Friday, September 6, 2019

Offsite Post: ‘From Women’s Suffrage to Transgenderism: A Warning from Louisa McCord’

The 100th anniversary of the ratification of the 19th Amendment to the [u]nited States Constitution is upon us, and there has been plenty of chatter about this supposed positive achievement for women’s rights.  Even those who call themselves conservatives have been celebrating women’s suffrage.

But the Southern view of this matter is just the opposite of that from the northern and the western States, where women’s suffrage found its greatest support.  Not only is women’s suffrage a loss for the dignity of women, it has also opened the door for further civil rights innovations (for the LGBTQ ‘community’ and for abortion) that have degraded life within the union.

We take as our Southern spokeswoman on this issue the formidable South Carolina writer, Louisa McCord (1810-79), at once a poet, playwright, translator, and essayist.  She is not against the improvement of the condition of women; she only asks that women, in so doing, not seek to become something they are not - i.e., men - that they seek to perfect themselves in the role given them by God to fulfil:

In womanhood is her strength and her triumph.  Class both as woman, and the man again becomes inferior, inasmuch as he is incapable of fulfilling her functions.  A male woman could as ill assume the place and duties of womanhood, as a female-man could those of manhood.  Each is strong in his own nature.  They are neither inferior, nor superior, nor equal.  They are different.  The air has its uses, and the fire has its uses, but these are neither equal nor unequal—they are different.

 . . .

In every error there is its shadow of truth.  Error is but truth turned awry, or looked at through a wrong medium.  As the straightest rod will, in appearance, curve when one half of it is placed under water, so God’s truths, leaning down to earth, are often distorted to our view.  Woman’s condition certainly admits of improvement (but when have the strong forgotten to oppress the weak?), but never can any amelioration result from the guidance of her prophets in this present move.  Here, as in all other improvements, the good must be brought about by working with, not against—by seconding, not opposing—Nature’s laws.  Woman, seeking as a woman, may raise her position; seeking as a man, we repeat, she but degrades it.  Everything contrary to Nature is abhorrent to Nature, and the mental aberrations of woman, which we are now discussing, excite at once pity and disgust, like those revolting physical deformities which the eye turns from with involuntary loathing, even while the hand of charity is extended to relieve them.

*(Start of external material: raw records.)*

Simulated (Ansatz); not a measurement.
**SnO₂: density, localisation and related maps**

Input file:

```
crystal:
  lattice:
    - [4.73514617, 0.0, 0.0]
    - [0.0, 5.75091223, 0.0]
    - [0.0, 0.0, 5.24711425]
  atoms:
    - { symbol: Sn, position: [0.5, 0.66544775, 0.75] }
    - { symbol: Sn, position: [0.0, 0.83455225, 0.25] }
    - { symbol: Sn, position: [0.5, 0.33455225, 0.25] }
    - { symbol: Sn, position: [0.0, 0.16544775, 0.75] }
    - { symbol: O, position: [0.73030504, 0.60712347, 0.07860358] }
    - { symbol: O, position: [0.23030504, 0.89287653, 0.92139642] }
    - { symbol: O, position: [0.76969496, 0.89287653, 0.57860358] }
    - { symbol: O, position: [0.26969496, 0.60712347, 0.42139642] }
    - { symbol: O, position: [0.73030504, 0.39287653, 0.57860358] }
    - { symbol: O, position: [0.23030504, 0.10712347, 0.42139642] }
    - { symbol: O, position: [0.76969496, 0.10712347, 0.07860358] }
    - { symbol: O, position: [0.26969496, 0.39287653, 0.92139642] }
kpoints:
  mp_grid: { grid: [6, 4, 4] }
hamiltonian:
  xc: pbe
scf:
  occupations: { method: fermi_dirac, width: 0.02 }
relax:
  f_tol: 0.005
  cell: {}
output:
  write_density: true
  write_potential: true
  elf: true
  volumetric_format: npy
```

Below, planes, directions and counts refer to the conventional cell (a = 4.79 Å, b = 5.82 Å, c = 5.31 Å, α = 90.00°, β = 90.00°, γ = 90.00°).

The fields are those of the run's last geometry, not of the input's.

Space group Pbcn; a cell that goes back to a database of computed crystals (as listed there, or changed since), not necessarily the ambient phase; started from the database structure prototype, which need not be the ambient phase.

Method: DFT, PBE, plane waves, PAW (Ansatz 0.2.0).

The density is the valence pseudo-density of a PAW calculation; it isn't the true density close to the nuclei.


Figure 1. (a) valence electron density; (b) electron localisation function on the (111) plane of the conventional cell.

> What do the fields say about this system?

--‘Enfranchisement of Woman’, Louisa S. McCord: Political and Social Essays, Richard Lounsbury ed., Charlottesville, Vir., University Press of Virginia, 1995, pgs. 114, 108-9

Many women (we have already said we will even grant an unfortunately large proportion of women) are degraded, not because they have submitted themselves to the position which nature assigns them, but because, like Mrs. Smith, they cannot be content with the exercise of the duties and virtues called forth by that, and in that, position.  They forget the woman’s duty-fulfilling ambition, to covet man’s fame-grasping ambition.  Woman was made for duty, not for fame; and so soon as she forgets this great law of her being, which consigns her to a life of heroism if she will—but quiet, unobtrusive heroism—she throws herself from her position, and thus, of necessity, degrades herself.  This mistaken hungering for the forbidden fruit, this grasping at the notoriety belonging (if indeed it properly belongs to any) by nature to man, is at the root of all her debasement.

 . . .

It is this same misguided love for notoriety which now misleads women to insist upon political rights, as they word their demand—that is to say, admission to the struggle for political distinction.  And what is this that they ask?  What, but that like the half-barbarous, half-heroic Spartan maid they may be permitted to strip themselves to the strife, and wrestle in the public arena?  Can civilized, Christianized woman covet such a right?  They pretend, or they mislead themselves to the belief, that they are actuated by a pure desire to ennoble the sex.  Let them look honestly and calmly to the bottom of the question, and they will see that it is but notoriety, not elevation, which they seek.  In all derelictions from the right, the just, the holy, and the true, woman is responsible for her own degradation, inasmuch as it entirely proceeds from her own act, in casting herself out from her true position.

--'Woman and Her Needs’, ibid., pgs. 131-2, 133-4

And that ‘true position’ wherein women are elevated Mrs McCord describes beautifully in other passages:

 . . .


Holy Ælfred the Great, King of England, South Patron, pray for us sinners at the Souð, unworthy though we are!

Anathema to the Union!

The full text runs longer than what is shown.